Introduction and Overview

EDA Exploration de Donnees Agrégatives
Exploratory Data Analysis

The acronyms used to name the program presented here reflect the main purpose and underlying principles of this interactive data analysis program: Exploratory data analysis is an approach to data analysis inspired and pioneered by John Tukey's seminal "Exploratory Data Analysis" (Reading, Mass 1977). This approach is understood here in the first place as an attitude and awareness towards methodological problems in their specific context of utilization. The EDA program is a general interactive tool for data analysis with a specialization in the area of analysis of aggregate data. The program grew out of teaching and research in the area of exploratory data analysis on the on hand and multivariate analysis on the other; this experience is reflected in the various aspects of the program.

This analysis tool is not a system with EDA techniques, but an analysis environment for exploratory analysis with some "standard" techniques. It is interactive, easy to use (but with many options left to the more advanced user); explicit procedures are preferred to automatic ones, thus providing a tool for open ended exploratory research. The program is conceived in a way to facilitate specific implementations for specific applications and easy adaptation of other program components, which then can take advantage of the syntax analysis, data handling and documentation facilities as well as the common library.

A command language using a few syntactical constructs (keywords, named values, names and variable lists) is used to communicate with the program. Variables analyzed reside in a work area (WA) which needs not be a rectangular data matrix. Variables are referred to by integer numbers or variable names. A variable descriptor allows for more documentation of variables. Numeric information can be stored in names and descriptors and be extracted from it (e.g. year of an election). Alphanumeric case identifications and a numeric grouping variable (column indices) are associated with each work area. Variables can be tied together as "bundles" (variable ties, groups of variables, row indices). The work area may be transposed; labels then become casids, variable-ties become group memberships and vice-versa. Associated with the work area are several matrices, where results are stored and manipulated: An area called MATRIX contains a similarity or dissimilarity matrix (e.g. correlations for the factor analysis), two matrices called C1 and C2 ("configurations") keep the results from dimensional analyses (e.g. in the case of principal components C1 contains the factor loadings, C2 the factor scores). These matrices are then used for displays (plots, coded lists) rotation, comparison etc.

Selections (filters, group-wise analysis) can be activated without altering the current work area.

"Documents" of any length can be used to describe data. They may be attached to variables, work areas, cases or user defined concepts; there are provisions for levels of documentation, for searching strings and for extracting numeric information from documents.

EDA specific system files are used to store data and documentation. Special attention has been paid to the communication with other standard packages, especially SPSS and SAS (EDA produces SPSS or SAS setups for the creation of an SPSS system file or a SAS data step).

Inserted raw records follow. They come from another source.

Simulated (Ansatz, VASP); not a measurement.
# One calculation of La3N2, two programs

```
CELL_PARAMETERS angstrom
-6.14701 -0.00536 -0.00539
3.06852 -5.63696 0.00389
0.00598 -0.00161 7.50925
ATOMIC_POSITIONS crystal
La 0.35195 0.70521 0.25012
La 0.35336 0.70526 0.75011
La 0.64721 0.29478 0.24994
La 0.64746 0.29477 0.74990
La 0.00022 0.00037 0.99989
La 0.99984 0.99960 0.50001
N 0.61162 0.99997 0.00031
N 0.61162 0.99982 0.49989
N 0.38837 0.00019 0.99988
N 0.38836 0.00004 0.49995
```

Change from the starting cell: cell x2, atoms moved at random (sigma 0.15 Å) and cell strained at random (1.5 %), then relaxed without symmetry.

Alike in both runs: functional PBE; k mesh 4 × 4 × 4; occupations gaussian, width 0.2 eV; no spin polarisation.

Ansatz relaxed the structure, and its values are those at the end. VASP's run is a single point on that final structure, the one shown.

EDA has a comprehensive set of arithmetic transformation commands (more than 100 arithmetic and logical functions including many EDA oriented functions). Data transformation and correction commands are provided. Arithmetic transformations may be applied to variables (conditionally or unconditionally), as well as to individual cases and matrix elements (case reference as target of an arithmetic expression). If the expressions specified yield scalar results EDA may be used like a calculator. Alterations are always flagged with a modification stamp (automatic modification of the variable descriptor) and documented by encoding the command used to alter the variable into its descriptor. Some macro capabilities (single line or multi-line macros) together with scalar variables and control structures facilitate repetitious tasks.

The results of an EDA sessions may be placed into a print file, either completely or selectively. Additional options and a text editor (also used to edit documents and macros) facilitate the transfer of the results to a text formatter.

Some of the program components are adaptions of already published programs (McNeil, Interactive Data Analysis, N. York, 1977; Anderberg: Cluster Analysis for applications, N. York 1973) Implemented analysis commands include: Displaying and summarizing single variables or groups of variables, a powerful plotting command (including case identification plots), bivariate and multivariate regression (Tukey), a smoothing program; simple display maps (stored in a map archive or user defined) analyses of groups of cases; profiles of cases. Multivariate analysis: Principal component analysis (including factor scoring, rotation and a general configuration manipulation routine), a series of hierarchical and non-hierarchical clustering techniques, T-Scale, correspondence analysis, MINISSA, MDS and canonical analysis.

EDA contains also a toolbox containing may tools useful when working with data or text. Depending upon your operating system these tools will be more or less useful to you. These tasks are not necessarily linked to work with EDA.

The user can also get on-line assistance on general concepts and the syntax of each command. For ease of use there is also a command line editor allowing to correct the current command and to remember and recall previous commands. More information on the EDA approach can be found in [Horber, 1980].